The Georgetown Alliance of Graduate Employees (GAGE), the university’s union of graduate students who work for their departments, came one step closer to official recognition from the school on Thursday. University administrators informed GAGE representatives that they are preparing to agree to a union election arbitrated by a third party.
GAGE represents graduate students who work as teaching or research assistants at Georgetown, often as a departmental requirement. The union is affiliated with the American Federation of Teachers, but has not been recognized by the university as a collective bargaining unit.
“This week we began discussions towards the goal of entering into a private election agreement that recognizes that our graduate students’ relationship with the University is fundamentally an educational one, while also responding to some graduate students’ desire to have a stronger voice in our continuing work to create conditions under which they can flourish,” wrote university spokesperson Rachel Pugh in an email to the Voice.
GAGE had proposed an election arbitrated by a third party. Union elections are typically administered by the National Labor Relations Board (NLRB), but GAGE believed that an election arbitrated by a third party would insure greater security for graduate student unions. “Should we hold an election through the NLRB,” wrote Hailey Huget, a member of GAGE, in an email to the Voice, “there is a chance that Georgetown could seek to legally challenge the results of the election after the fact — and, in so doing, end up overturning the 2016 Columbia decision.” In a 2016 case involving Columbia University, the NLRB ruled that graduate students who work for their departments are employees. GAGE requested an election run by the American Arbitration Association, which administered the graduate student election at Cornell University.

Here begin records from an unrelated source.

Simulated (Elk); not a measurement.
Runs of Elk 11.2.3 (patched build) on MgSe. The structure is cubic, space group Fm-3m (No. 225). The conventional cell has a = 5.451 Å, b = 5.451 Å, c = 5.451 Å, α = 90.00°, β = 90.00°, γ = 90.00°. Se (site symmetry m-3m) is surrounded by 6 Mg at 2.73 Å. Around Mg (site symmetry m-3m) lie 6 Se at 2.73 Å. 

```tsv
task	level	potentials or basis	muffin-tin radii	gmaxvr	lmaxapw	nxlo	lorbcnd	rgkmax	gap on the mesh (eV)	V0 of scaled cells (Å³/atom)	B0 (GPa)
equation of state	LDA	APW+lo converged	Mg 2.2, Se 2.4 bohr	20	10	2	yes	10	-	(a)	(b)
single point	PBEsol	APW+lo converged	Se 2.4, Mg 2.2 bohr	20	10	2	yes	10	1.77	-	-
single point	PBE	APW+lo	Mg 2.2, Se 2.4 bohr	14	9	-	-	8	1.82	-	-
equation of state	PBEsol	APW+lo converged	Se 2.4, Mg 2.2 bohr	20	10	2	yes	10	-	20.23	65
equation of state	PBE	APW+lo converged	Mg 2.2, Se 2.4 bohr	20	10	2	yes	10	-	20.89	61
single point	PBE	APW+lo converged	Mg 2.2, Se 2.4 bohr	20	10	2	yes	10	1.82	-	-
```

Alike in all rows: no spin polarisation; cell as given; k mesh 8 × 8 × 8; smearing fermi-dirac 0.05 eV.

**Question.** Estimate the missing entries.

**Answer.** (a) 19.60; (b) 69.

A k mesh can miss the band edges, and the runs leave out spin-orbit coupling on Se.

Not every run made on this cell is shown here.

The university expressed a commitment to GAGE to respect the results of an election, even if the NLRB reverses its position on graduate students. “Georgetown will respect our rights to vote for a union and, if the graduate workers vote in favor of unionization, collectively bargain a contract even if the NLRB reverses its earlier decision allowing graduate workers to unionize,” the GAGE organizing committee wrote to members in an email.
Organizers have been concerned that the labor board, under increasing pressure from the Trump administration, might reverse its Obama-era decision on graduate students before any unions are actually formed. “A few other universities, despite talking a big game of opposing the Trump administration and stuff, when their grad workers have tried to unionize they use these stall tactics, in the hopes that the administration would overturn our standing as workers,” Karen Rice, a fourth year doctoral student affiliated with GAGE, told the Voice on Dec. 4.
The university’s commitment has come after months of organizing by GAGE. Three months ago, the union asked for voluntary recognition from the university, claiming that over 50 percent of eligible graduate students had indicated their support for a union by signing cards and other documents. The administration declined in a letter, writing that the university’s relationship with graduate students is purely educational, and not one of employer and employee. The letter also expressed doubt that a union with a significant annual change in membership could be a stable bargaining unit.
The university has since emphasized that it has never voluntarily recognized unions that have only shown support through signed cards and forms. “All of Georgetown’s unions were selected through NLRB elections, which provide for a secret ballot and strict procedures to ensure that there is no employer or union coercion of voters,” a university webpage on unionization reads.
The university also said in the letter that the Georgetown Just Employment Policy, which assures that the administration will respect the right to unionize, does not apply to graduate students. In response, a majority of the Advisory Committee on Business Practices, which directs the university on the Just Employment Policy, resigned. The resigning members included three professors, three undergraduate students, and one staff member from the Kalmanovitz Initiative.
GAGE had been organizing this week to demand a response from administrators. “This latest announcement from the administration comes after a week of action in which graduate workers, together with alumni, undergraduates, university faculty and staff, and allies from the DC labor community, united to demand that President DeGioia live up to Georgetown’s values as a Catholic and Jesuit institution and respect the rights of graduate workers to unionize,” the organizing committee email reads. Organizers called and emailed the president’s office repeatedly, while planning an ironic awards ceremony for the administration outside the alumni association’s annual service recognition awards. After the commitment was given, GAGE cancelled the event.
“We have seen that the administration responds to collective action from us and from our supporters in the wider Georgetown and DC community,” GAGE wrote on its website. “Organizing works.”